The (?=*stuff*) is known as a "lookahead assertion". It acts as a condition for the match but is not itself part of the match.
In C# code:
String inputstring = "[Computers]-[Apple]-[Laptop],[Cables]-[Cables,Connectors],[Adapters]";
foreach(String s in Regex.Split(inputstring, #",(?=\[)"))

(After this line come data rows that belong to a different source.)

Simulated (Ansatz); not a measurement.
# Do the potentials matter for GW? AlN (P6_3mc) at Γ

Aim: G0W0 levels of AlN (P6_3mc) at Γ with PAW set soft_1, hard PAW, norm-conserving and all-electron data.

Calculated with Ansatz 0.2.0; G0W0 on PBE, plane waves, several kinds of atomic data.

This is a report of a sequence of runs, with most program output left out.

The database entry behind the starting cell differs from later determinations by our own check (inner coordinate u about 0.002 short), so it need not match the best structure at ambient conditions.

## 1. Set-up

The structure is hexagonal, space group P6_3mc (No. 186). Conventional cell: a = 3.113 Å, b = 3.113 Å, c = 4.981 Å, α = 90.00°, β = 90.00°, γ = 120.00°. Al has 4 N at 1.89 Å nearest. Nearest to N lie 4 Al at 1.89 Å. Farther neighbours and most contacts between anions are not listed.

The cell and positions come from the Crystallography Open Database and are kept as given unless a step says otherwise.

System.Console.Out.WriteLine(s);
In Java code:
String inputstring = "[Computers]-[Apple]-[Laptop],[Cables]-[Cables,Connectors],[Adapters]";
Pattern p = Pattern.compile(",(?=\\[)"));
for(String s : p.split(inputstring))
System.out.println(s);
Either produces:
[Computers]-[Apple]-[Laptop]
[Cables]-[Cables,Connectors]
[Adapters]
Although I believe the best approach here is to use split (as presented by #j__m's answer), here's an approach that uses matching rather than splitting.
Regex:
(\[.*?\](?!-))
Example usage:
String input = "[Computers]-[Apple]-[Laptop],[Cables]-[Cables,Connectors],[Adapters]";
Pattern p = Pattern.compile("(\\[.*?\\](?!-))");
Matcher m = p.matcher(input);
while (m.find()) {
System.out.println(m.group(1));
}
Resulting output:
[Computers]-[Apple]-[Laptop]
[Cables]-[Cables,Connectors]
[Adapters]
An answer that doesn't use regular expressions (if that's worth something in ease of understanding what's going on) is:
substitute "]#[" for "],["
split on "#"